Stories

Curating in the Social Media Age

Posted by: Mellany Artmstrong

Li sumpter, PhD, admits she doesn’t spend a lot of time on social media, but she says digital platforms are creating an evolution in the practice of curating.

“It can get overwhelming, those platforms, in terms of all the images and things that are coming at you,” she said. “But at the same time, when it’s done really well, it can be really powerful and pretty amazing in terms of what everyday people can do with these tools to curate images that then convey messages or stories.”

Sumpter teaches Curatorial Projects as well as Thinking and Working Like a Curator, and has also taught Curatorial Methods at Moore, which has the first undergraduate Curatorial Studies major of its kind in the country.

She says Instagram, Facebook and Snapchat are putting the spotlight on the trained eye of a curator.

“I think there has been an un­derscoring of curatorial fellowships, and the idea of what it means to have that specified training in curating,” she said.

Sumpter believes curators must emphasize education and help view­ers to understand the artist’s vision and intentions when engaging with various art forms.

“That’s something that I think is also a trend, that now curators are really thinking hard about how to engage audiences beyond just putting art on the walls or having a screening or even performance art,” she said.

Sumpter says she is blown away by the ways in which curatorial stu­dents can express their ideas.

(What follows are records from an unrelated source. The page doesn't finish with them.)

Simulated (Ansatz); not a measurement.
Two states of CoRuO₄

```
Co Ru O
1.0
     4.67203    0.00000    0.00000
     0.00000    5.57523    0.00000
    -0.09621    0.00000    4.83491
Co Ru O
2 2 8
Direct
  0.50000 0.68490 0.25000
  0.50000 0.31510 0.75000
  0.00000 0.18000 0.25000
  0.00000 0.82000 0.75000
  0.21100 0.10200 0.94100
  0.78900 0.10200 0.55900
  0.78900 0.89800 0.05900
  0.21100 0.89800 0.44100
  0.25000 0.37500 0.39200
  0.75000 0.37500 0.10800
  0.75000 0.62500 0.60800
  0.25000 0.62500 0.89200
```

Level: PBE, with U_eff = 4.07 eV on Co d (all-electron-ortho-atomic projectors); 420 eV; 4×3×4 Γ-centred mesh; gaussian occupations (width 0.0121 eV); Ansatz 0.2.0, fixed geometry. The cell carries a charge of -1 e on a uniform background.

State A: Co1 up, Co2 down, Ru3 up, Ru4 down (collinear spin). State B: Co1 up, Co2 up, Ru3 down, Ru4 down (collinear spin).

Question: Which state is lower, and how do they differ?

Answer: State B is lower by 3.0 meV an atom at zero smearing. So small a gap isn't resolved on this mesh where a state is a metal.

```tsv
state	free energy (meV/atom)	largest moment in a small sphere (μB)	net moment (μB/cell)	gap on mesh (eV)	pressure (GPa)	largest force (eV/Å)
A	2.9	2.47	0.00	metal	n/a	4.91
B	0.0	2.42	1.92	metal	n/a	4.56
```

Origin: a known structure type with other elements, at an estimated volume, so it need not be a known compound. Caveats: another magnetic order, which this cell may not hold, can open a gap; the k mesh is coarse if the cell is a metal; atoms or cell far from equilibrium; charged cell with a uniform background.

“For example, the students I’m working with, a lot of them have skills in InDesign or design software pro­grams that allow them to take their vision and communicate it through infographics and all kinds of things,” she said. “A lot of the students here at Moore, they come with these skills. It puts them at an advantage.”

Sumpter says those skills have come into play in an ongoing partnership with Park Towne Place Apartments on the Benjamin Franklin Parkway, not far from Moore. Curatorial Studies students are soliciting and selecting art for the corridors on each residential floor, some of which includes a huge digital printout of a Thomas Eakins paint­ing, as well framed reproductions of Eakins’ works. Students also write the wall labels describing the art.

Another trend she’s noticing is a push for diversity.

“One of the things I’m really happy to see, as far as changes in the field, is that there are designat­ed fellowships now for expanding the field in a diverse way,” she said, pointing to fellowships created at the Pennsylvania Academy of the Fine Arts and at the Philadelphia Museum of Art for curators of color.

“I think that it really says some­thing about the idea of access and agency, inclusion and equity,” Sumpter said. “When you think about the fact that images define our world, it’s very important that the people who have that power to create and curate this visual experience, that all walks of life are represented and have that power.”